At CMRC Joyce Smith offered a discussion of the struggle between church and media as meaning-making insitutions in the conext of her favourite television program, Rescue Me. Not aired in Australia (yet), the drama series focusses on one character, a fire-figher in New York City who comes from Irish-Catholic heritage and struggles to find meaning in his life after the breakdown of his marriage and the loss of family members in the 9-11 disaster.

The show has received negative reviews and protests from the American Catholic Defence League, in its portrayals of Jesus and other biblical characters and in the presentation of other characters, such as a laicised priest and another priest who is arrested for peadophilia.

Smith offers the show as an alternative space where audiences reconsider the Christian story, and as an example of television’s power to reinterpret and portray the biblical story. She sets it alongside other examples such as The Passion of the Christ.

My first reaction to these statements was “No, they aren’t bad because they challenge the Church’s authority to present the Christian story. They are bad because their interpretation is just wrong.” Immediately I saw myself doing exactly what Smith was saying the Church was doing: I see them as bad because they don’t interpret the story and its characters my way. And this, I think, is exactly what the Church and its bodies, like the American Catholic Defence League, is going through. The Church is on trial in this show, and the Christian story is set above and outide its context, and therefore control.

Can’t wait for the show to come to our shores. Thanks, Joyce, for your presentation and for identifying the struggle that I’m also having.

1. What are Australian churches doing with the web?
Man, what aren’t they doing? They’re embracing it, exploiting it, ignoring it, defaming it, you naming it.

The Catholics have set up a Christian alternative to Facebook called XT3 which doesn’t look so bad. It was established in the advent of WYD08 but I think it’s kept going. I think they have priests and counsellors and youth workers on the site. The Uniting Church has The Transit Lounge which is at first sight a simple structured web site but has paths to discussion groups and blogs.

The Sydney Anglicans have extended their web presence to include a variety of blog and podcast feeds, which seem to be a web-based extension of resources for parishes and groups, but there are forums and a news feed. It seems way more institutional based than the others above (e.g. what the Syndey Anglicans are doing rather than what people in the church are doing). However I know there is a sister site for young people around, and I just did a search of my own blog to find a link to it, christianity.net.au, which I think is just pure proselytism, good ol’ Sydney Anglican style. Speaking of proselytism, there’s also the Jesus – All about life campaign.

The Australian Christian Channel has an interesting ministry model and are moving from TV to mobile technologies, and networking with other PayTV entities in SE Asia. I don’t know much apart from this, that I’ve been told by other researchers, but I will hopefully speaking with some of them in the future around a research project.

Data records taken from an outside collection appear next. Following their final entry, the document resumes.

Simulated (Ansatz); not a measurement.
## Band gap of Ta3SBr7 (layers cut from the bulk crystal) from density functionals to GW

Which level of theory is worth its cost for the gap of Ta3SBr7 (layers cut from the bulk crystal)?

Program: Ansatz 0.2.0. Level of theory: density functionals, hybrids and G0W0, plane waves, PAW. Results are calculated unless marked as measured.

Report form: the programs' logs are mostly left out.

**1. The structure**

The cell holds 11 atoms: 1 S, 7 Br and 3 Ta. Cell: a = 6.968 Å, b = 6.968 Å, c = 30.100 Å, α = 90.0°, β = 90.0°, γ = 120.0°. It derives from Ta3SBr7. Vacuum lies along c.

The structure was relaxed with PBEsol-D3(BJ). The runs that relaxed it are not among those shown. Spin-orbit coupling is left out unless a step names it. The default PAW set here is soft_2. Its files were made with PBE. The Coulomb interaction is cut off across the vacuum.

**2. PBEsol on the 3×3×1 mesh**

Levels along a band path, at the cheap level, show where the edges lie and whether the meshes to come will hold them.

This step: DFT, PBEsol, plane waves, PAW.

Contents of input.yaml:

I can’t remember from the top of my head anything else, but of course heaps of Christians are writing blogs, SNS pages, as are Christian groups and local churches. Tonnes of stuff around.

As I wrote in this paper, I reckon the trend at the moment is for churches to downplay their denominational identity, even the labels of Christians, in favour of talk about God and Jesus. The word Christian is no longer cool, Anglican, Catholic, Pentecostal, Methodist, not cool. God, JC, spirituality and stuff, still okay.